What Is Vendor Management? (+Challenges, Process, Tools)

What Is Vendor Management? (+Challenges, Process, Tools)

Vendor management is the various business processes that organizations go through when working with multiple suppliers and vendors to control costs, reduce risk, and offer excellent service. It empowers companies to optimize costs, reduces potential risks, and ensures high-quality service deliverability – all while managing relationships with dozens of vendors and suppliers.

In this guide, we’ll cover the types of vendor management, break down the entire process into actionable steps, highlight the challenges you should be prepared for, and highlight the best vendor management system (or VMS) to help manage your supplier relationships.

What Is Vendor Management?

Vendor management is a set of practices that businesses follow to find the right vendors and build mutually beneficial relationships with them to control overall cost, reduce risk, and continue to offer excellent servce. It involves vendor analysis, sourcing, contract management, performance reviews, and all the other interactions that you might have with your suppliers.

Often, companies only create processes to manage the first few stages of vendor management – the stages where they source the most cost-effective solution and sign a contract. However, creating an effective vendor management framework offers benefits far beyond just agreeing to a relationship.

Types of Vendor Management

There are nine types of vendor management every company deals with regularly when managing their supplier relationships:

1. Procurement

Procurement is the practice of researching and obtaining products or services critical for performing organization operations.

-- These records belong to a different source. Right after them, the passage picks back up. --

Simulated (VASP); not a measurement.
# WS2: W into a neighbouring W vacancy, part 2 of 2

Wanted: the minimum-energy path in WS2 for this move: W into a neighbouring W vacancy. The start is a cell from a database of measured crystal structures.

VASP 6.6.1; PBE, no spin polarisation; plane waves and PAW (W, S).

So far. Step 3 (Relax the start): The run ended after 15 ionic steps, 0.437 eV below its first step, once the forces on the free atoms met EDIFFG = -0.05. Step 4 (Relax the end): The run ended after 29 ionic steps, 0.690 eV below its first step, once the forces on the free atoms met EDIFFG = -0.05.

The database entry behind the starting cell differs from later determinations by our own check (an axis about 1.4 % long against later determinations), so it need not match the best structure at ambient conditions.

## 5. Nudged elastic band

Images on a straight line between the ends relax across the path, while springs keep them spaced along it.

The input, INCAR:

It’s the first and probably most important stage of vendor management. If you manage to find the right supplier, the rest of the journey shouldn’t be a problem.

Procurement includes the following steps:

  • Identifying the need
  • Requesting the purchase
  • Reviewing the request
  • Assessing vendors
  • Requesting quotations
  • Negotiating and signing a contract
  • Receiving supply

2. Vendor onboarding

The other aspect of vendor management is vendor onboarding. It’s the process of providing vendors with all the necessary information, tools, and permissions to activate new suppliers successfully. A solid onboarding process builds the ground for strong buyer-supplier relationships.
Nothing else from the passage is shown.